Editorial: Violent rites

(Editorial Cartoon by Josua Cabrera)

THOSE who know, don’t say. And those who say, don’t know. No pain, no gain. No cross, no crown.

These statements pretty much capture the culture of hazing in organizations. They are done in secret spaces and neophytes and plebes who agree to the ordeal are committed to some confidentiality. They agree because being embraced into the organization as a full-pledged member is reward at its highest form. The common view is that the more heightened the pain, the stronger the loyalty and commitment that are gained. Psychologist Robert Cialdini cited an observation that “persons who go through a great deal of trouble or pain to attain something tend to value it more highly than person who attain the same thing with a minimum effort.”

Practitioners of hazing keep their enthusiasm in defending these activities, said Cialdini, despite the practice being outlawed because it serves the purpose of building solidarity. Other studies also found that hazing “engender conformity within a social group.”

A research traces the term “hazing” to Harvard University where, in 1848, was used to refer to “express the treatment that freshmen sometimes received from upperclassmen.” The use was preceded in the 1670’s “hawze,” which meant “confound or frighten.” It also took root from the 1450’s French “haser,” which meant to “irritate or annoy.”

Under Section 1 of the Philippine Republic Act 8049, or the “Act Regulating Hazing and Other Forms of Initiation Rites in Fraternities, Sororities, and Other Organizations and Providing Penalties Therefore,” hazing is defined as “an initiation rite or practice as a prerequisite for admission into membership in a fraternity, sorority or organization by placing the recruit, neophyte or applicant in some embarrassing or humiliating situations such as forcing him to do menial, silly, foolish and other similar tasks or activities or otherwise subjecting him to physical of psychological suffering or injury.”

The law emphasizes that the “organizations” cover the police and military, including the Philippine Military Academy. However, with due recommendation from the chief officers of these organizations, physical, mental and psychological testing to determine the fitness of a prospective member are not considered hazing.

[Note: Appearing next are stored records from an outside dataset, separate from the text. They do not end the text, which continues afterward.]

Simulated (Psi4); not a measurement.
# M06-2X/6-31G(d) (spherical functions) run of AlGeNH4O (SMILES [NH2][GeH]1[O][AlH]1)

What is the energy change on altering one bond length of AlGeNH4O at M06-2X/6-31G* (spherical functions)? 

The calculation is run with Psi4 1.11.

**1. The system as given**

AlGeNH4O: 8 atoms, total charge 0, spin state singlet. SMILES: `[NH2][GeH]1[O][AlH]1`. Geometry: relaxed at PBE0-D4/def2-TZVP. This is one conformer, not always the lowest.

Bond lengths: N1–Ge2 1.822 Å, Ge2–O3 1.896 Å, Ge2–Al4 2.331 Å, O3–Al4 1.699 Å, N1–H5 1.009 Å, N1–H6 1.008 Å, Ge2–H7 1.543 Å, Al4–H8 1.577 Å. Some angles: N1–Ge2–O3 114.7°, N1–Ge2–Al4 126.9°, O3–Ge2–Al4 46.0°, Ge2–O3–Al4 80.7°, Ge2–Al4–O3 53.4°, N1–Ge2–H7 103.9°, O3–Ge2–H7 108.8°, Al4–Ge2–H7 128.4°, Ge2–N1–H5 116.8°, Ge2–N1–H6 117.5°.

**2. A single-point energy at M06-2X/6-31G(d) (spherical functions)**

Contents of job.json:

The other sections of the law, however, enlist a number of punishments depending on the gravity of injury the practice of hazing has caused upon a prospective member.

Former Philippine National Police (PNP) chief and now Senator Bato dela Rosa and PNP Chief Oscar Albayalde, although later clarifying their stand on hazing, earlier admitted that they have been at one time or another been recipients of the practice in their cadet days at the PMA. De la Rosa said it was hazing that molded him into the person he is now. Albayalde said hazing is a matter of perception, and later condemns the death of PMA Cadet 4th Class Darwin Dormitorio as an “affront” to PMA values.

Hazing, because of its secretive nature, is a practice that is difficult to stop. Although the law requires written notice before any act of initiation is done with the presence of school authorities, ground reality tells a different tale.

“Hindi ko talaga maalis yan,” President Rodrigo Duterte admits, just shortly after signing the Anti-Hazing Act of 2018.

Although that doesn’t mean we give up on vigilance against any act of violence done on individuals, be they as a means to test their zeal for membership in groups or whatnot.